Pro: Electric cars have come a long way. Electricity is less expensive than gasoline and is more efficient. While the costs of operations and the amortization of the costs of EVs don’t balance for Orange County consumers now, prices are coming down and EVs soon will be attractive to more households.

Con: EVs are not accessible to most Americans. They are too expensive, even with present federal subsidies, for middle-class households in O.C. and elsewhere, and they are not accessible at all to lower-income households. The new cars cannot go beyond 250 miles on a fully charged battery. While the number of charging stations is increasing, it’s still difficult to find one. It’s scary when you’re low on power.

2. The emissions

Pro: EVs are essential to reduce GHG emissions. They are close to zero emitters of carbon. They would really help the environment. The nation should move rapidly to expand their use.

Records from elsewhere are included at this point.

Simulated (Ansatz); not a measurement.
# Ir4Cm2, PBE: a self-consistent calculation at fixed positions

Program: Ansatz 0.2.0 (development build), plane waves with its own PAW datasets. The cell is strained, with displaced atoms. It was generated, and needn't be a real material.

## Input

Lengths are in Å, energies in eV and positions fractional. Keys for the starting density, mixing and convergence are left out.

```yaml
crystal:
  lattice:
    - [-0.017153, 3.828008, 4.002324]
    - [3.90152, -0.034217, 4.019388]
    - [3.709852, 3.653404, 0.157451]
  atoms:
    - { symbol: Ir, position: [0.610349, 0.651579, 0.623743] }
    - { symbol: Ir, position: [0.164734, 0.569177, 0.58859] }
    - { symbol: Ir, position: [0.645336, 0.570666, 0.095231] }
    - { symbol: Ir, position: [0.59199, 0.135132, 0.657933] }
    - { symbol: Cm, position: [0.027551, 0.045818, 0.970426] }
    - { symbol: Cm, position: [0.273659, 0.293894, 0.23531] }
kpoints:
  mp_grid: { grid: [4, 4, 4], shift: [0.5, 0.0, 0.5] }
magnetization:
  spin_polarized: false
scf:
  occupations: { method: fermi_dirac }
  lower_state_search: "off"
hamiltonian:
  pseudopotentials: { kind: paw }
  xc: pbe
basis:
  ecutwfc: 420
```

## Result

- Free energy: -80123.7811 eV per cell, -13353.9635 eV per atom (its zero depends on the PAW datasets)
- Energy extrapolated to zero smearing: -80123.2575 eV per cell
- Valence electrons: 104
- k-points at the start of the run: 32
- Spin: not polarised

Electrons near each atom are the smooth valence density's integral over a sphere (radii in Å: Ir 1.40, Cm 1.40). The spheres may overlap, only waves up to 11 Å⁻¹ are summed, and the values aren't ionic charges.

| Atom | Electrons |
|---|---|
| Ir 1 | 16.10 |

Con: About a third of the power in the nation comes from coal, which emits large amounts of carbon. Therefore, many EVs, at least indirectly, are responsible for GHG emissions. Even if power plants use natural gas, the carbon that is generated by the plant, while less than what is emitted by coal, is still significant. Before we crown EVs as zero or low-emission vehicles, GHG emissions must be fairly allocated to electric vehicles based on the power received from the power plant.

3. The market

Pro: GM just announced it is aiming to sell 500,000 electric vehicles by 2017. Its leaders, as well as the leadership of the other major car companies, say that electric cars are here to stay and will begin to attract larger markets.

Con: The auto companies have made promises before and have pulled back when the market was not ready for their products. One of the more visible electric-car makers – Fisker – has real financial problems based on supply-chain issues, battery problems, financing and production difficulties. Right now, the market for electric vehicles is uncertain, except, perhaps, among the more affluent. To reach a broad market, prices for a four- or five-seater vehicles must approximate $30,000 or less without a subsidy. Fewer than 50,000 EVs were sold last year. Auto companies are considering larger investments in hybrids.